Enduring Commitments Abroad
Listen to Rep. Paul deliver this address.
Last week President Obama made a surprise pre-dawn trip to Afghanistan to mark the one-year anniversary of the killing of Osama bin Laden and to sign a document further extending the U.S. presence in that country. The president said, “We’re building an enduring partnership. … As you stand up, you will not stand alone.” What that means in practice is that the U.S. will continue its efforts to prop up the government in Afghanistan for another 10 years beyond the promised withdrawal date of 2014.
To those of us who believe the U.S. should leave Afghanistan immediately, the president retorted, “We must give Afghanistan the opportunity to stabilize.” But how long will that take, when we have already fought the longest war in our nation’s history at incredible human and economic cost to the nation and no end is in sight?

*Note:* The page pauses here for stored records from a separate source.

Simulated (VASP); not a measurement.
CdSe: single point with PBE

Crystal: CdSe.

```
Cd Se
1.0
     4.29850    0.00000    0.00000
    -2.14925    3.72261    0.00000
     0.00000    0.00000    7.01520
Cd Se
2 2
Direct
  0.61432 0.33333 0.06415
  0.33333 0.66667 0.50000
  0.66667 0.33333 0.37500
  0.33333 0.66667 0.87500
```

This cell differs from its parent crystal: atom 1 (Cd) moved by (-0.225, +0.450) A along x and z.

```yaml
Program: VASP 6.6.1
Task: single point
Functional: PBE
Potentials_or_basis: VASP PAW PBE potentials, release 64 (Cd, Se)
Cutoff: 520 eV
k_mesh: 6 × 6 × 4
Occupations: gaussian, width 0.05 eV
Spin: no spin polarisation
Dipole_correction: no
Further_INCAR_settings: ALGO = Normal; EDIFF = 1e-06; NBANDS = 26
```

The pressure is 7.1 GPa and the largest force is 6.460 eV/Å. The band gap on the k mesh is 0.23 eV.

There is little evidence of any sustained increase in stability in Afghanistan, and, in fact, April saw the loss of 34 more American troops and an escalation of violence and upheaval. Within 90 minutes of the president’s departure, seven more people were killed in Kabul by a suicide bomber. It is clear that our presence in that country is not creating any real stability. With Osama bin Laden dead and the al-Qaeda presence in Afghanistan virtually nonexistent, we are reduced to nation-building in a nation where there is no real nation to build.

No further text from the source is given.